It's time to answer another question in the Wolfire community interview! After the dev studio tour question, the second most popular question, with 38 likes, comes from Swordarm. In typical Swordarm fashion, his question is actually five questions, so I think it warrants its own post with five answers.

Bunny questions

1) Mentioning that studio tour again (great idea from Liam here!). Demanding a video tour of the sacred halls, best including numerous interesting facts as well as a "our daily schedule" feature. Trust me, that's going to be an entertaining hit on Gametrailers & Co ;-)

Already in the works. Be sure to check out John's work space tour. More videos should be coming soon!

2) What are your current plans for the weapon combat? Knives worked really well in Lugaru, swords and staffs didn't. Instead of the reversal mayhem or "ha hit you, dead!!!", I'd like longer, more complex and more cinematic sword battles, with blocks and evading swings and a general high level of bad-assing ;-)
Since you changed the fighting system design document some months ago to make it more Lugaru-ish, that's a point I am worried about.
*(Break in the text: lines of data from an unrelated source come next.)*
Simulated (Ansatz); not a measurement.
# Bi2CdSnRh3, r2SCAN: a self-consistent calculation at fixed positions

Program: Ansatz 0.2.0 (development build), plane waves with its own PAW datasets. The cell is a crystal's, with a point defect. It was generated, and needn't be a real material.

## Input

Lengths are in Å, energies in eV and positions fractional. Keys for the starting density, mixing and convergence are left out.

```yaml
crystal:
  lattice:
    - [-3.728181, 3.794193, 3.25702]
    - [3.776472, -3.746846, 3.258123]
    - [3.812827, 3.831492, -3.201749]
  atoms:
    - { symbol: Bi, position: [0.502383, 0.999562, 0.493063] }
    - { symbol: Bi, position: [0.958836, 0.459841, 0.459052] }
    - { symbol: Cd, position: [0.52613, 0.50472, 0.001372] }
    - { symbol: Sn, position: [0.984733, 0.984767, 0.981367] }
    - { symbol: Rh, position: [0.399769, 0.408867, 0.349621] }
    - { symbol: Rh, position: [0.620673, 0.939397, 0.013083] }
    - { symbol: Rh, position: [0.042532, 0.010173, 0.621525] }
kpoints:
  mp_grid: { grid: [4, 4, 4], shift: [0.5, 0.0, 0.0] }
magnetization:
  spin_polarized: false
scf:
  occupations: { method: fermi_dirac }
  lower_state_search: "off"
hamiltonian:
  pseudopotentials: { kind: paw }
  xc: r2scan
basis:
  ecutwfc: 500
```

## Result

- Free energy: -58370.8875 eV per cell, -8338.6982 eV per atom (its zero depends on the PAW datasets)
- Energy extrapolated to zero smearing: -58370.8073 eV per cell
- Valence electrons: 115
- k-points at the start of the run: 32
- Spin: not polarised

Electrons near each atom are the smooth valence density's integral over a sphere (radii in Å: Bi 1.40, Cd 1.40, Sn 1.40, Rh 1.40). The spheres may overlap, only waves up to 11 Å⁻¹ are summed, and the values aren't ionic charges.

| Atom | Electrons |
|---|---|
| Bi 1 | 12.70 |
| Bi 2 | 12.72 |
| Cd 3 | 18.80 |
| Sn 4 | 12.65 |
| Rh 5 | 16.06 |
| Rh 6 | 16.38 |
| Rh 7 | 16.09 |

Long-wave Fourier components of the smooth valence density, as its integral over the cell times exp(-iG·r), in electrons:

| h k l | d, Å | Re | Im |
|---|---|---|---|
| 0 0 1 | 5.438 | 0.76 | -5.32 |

One major change we are thinking about, which would certainly layer on some complexity is the inclusion of right click as an extra attack button. Two attack buttons means potentially twice the number of plausible contexts that can be used to trigger attacks. Perhaps left click, could trigger aggressive attacks, while right click would call on a repertoire of parries and blocks. I think such a system could easily create the extended cinematic armed battles you are describing.

One danger though is that adding complexity doesn't necessary lead to fun gameplay. I remember a game called Enter the Matrix. They motion captured tons of "complex cinematic" armed and unarmed wire-fu moves. Unfortunately, there were so many moves, that there was no intuitive way for the player to maintain direct control over what was going on. Therefore, while I really enjoyed watching the cinematic mo-cap at first, I was dismayed that the gameplay itself was reduced to spamming the attack keys and praying that something beneficial would happen.

Fortunately, there are "cinematic" effects that don't make fights more "complex". The slow motion effect is probably the best example of this, because not only does it serve to create the 300 effect to highlight cool moves, but it literally provides a means of giving the player more time to think about their next move. This was a fun part of Lugaru and we will certainly have some slow-mo effects in Overgrowth as well.

Now that we have laid the core foundation of our scripting system, we are getting close to being able to address combat directly. We have a lot of ideas about things that would probably be awesome but we don't want to commit to them until they have been thoroughly playtested. We will certainly revisit this topic when we can.

3) The individual levels of Overgrowth will be large, open and open ended, but what the hell happens if the player runs away? Damn you open terrain! How do you prevent the player from leaving the play area, surely you have something better in mind than invisible walls, yes?

If the player has left intentionally then there is not really anything we can (or should) do. However, if they accidentally got lost, that is a failure on our part that we will want to fix as much as possible.

This is a pretty hotly debated issue, with a huge thread in the Secret Preorder Forum. Given that "invisible walls" were not really a problem in Lugaru, we don't really want to make super ambitious plans to implement infinite terrain or the other suggestions before we know that the Lugaru solution is actually unacceptable.

4) Any time frame for starting the work on the combat system and the ragdoll-animation integration? Aka, when will the Alpha be a playable game lol :-)

Ragdoll integration is done. Basic scripting is in and linked to our animation system. While I still don't have an official date for you, I can say with authority that we are getting dangerously close to some gameplay.

5) How much money does the production of Overgrowth eat in a month? (Subways included, you poor addicted programmers)

Because Jeff and I decided months ago that we could save Wolfire a lot of money by living at home with our parents (thanks Mom and Dad!) our living costs are very low. We have occasional small expenses like traveling to miscellaneous game developer events, bandwidth fees for hosting the alpha (although Mow has donated servers which dramatically reduce this), and random other things that pop up.

In reality, our biggest cost is opportunity cost. While preorders mostly offset our humble living expenses, we are not making anywhere near the money we could have by working for a large corporate development studio.

We are not expecting to break even right now -- the fact that preorders are doing pretty well is an unexpected bonus, and we'd like to spend any money that comes our way to make Overgrowth as good as possible. That's why we splurged on speedy computers early on. We are also thinking about ways to spend our recent Organic Preorder Pack money too. In addition to server admin housekeeping, we should hopefully have a few more things to announce on that front soon.